Comfort Food Favorite: Red Iguana

Comfort, it turns out, is not relative, at least with food. No matter the cuisine or the culture that any given dish springs from, it will contain one neurological common denominator, buried in the primal place in our brains: Nostalgia

In search of Salt Lake’s best comfort food, we asked six restaurateurs and chefs what comfort food means to them. In our final edition, we spoke to the minds behind Red Iguana about their nuanced comfort meals that stem from family legacy.

The People: Lucy Cardenas and Bill Coker

The Restaurant: Red Iguana and Red Iguana 2

Red Iguana Salt Lake City
Lucy Cardenas and Bill Coker. Photo by Adam Finkle

Lucy Cardenas grew up in her family’s restaurants, eating some of the same dishes she still serves today at Red Iguana and Red Iguana 2. “Comfort food always reminds me of something in your childhood. My father’s chile verde was the best,” she says. “My family has been serving my father’s chile verde since 1965 along with my mother’s rice.” Still, her take on the potential of comfort food is nuanced, “Comfort food isn’t any one thing. I think it’s very individual. Some people grow up having beans all of the time, and now they never want to eat beans. I could eat a plate of beans every day.” If you’ve had their beans, you probably would too.

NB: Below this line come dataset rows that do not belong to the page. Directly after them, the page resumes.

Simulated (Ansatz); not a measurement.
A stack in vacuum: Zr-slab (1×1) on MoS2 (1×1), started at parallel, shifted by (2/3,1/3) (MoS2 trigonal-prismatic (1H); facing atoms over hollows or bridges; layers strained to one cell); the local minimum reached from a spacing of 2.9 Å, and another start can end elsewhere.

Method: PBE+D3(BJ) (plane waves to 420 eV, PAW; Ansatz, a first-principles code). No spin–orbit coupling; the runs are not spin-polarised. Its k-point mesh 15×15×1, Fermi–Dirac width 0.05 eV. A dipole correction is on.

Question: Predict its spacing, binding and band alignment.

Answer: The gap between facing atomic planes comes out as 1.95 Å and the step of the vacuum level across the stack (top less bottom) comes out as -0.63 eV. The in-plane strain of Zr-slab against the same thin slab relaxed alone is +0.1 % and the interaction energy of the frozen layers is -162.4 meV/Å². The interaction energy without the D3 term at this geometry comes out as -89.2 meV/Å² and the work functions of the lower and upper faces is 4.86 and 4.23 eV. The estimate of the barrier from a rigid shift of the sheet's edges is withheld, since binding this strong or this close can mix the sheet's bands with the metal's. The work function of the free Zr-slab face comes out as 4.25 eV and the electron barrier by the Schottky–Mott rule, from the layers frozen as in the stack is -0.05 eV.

When it came to putting together the perfect comfort meal, Cardenas and her partner Bill Coker were hard-pressed not to name their entire menu. “We have as many as nine moles,” says Coker. Mole is a thick, spicy sauce that can stand on its own or top enchiladas and other dishes, typically made from fruits, nuts and chili peppers. “We also make pozole a few times a week.” Pozole is a warm bowl of fragrant goodness—a stew made from pork, hominy and chili peppers. Coker also finds comfort in their hongos al ajillo, “It’s mushrooms sauteed in garlic and butter and a good-looking side dish.” And for dessert? “Sopapillas…or our flan,” he says.

Cardenas’ comfort food focus is more dialed in. “Huevos,” she says. “Anything with an egg.” Her description of their Sunrise Burrito is enough to put most people in a pleasant food coma: pork chile verde burritos that are also smothered in chile verde and melted jack cheese and topped with two eggs. Of course, it comes back to that chile verde, the recipe perfected by her father. “The chile verde is one of our most popular dishes. We have chef friends who have tried to emulate it and haven’t been successful.”

The chile verde, a family legacy,  has been on the menu since Cardenas’ parents Ramon and Maria opened their first restaurant in the Salt Lake Valley, Casa Grande, and the tradition continued when Red Iguana opened in 1985 with the motto “killer Mexican food.” Red Iguana 2 is the sequel to Red Iguana, just a few blocks away from its predecessor with the exact same menu. Cardenas and Coker, ignoring conventional wisdom, opened up the second location to help meet the staggering demand for the first, where people line up down the street to get a table. The second location offers diners a just-as-good-if-not-better alternative, when the wait at Red Iguana gets long, to get a comfortable seat rather than queuing up outside. Now, more than ten years later, the gamble seems to have paid off, and the Cardenas’ legacy killer comfort food lives on. “We’re excited to still be going after 37 years,” she says. “We’re just happy to be here.”  

If You Go…

Red Iguana 2

Sunday–Thursday open 11 a.m.-9 p.m.

Friday–Saturday open 11 a.m.-10 p.m.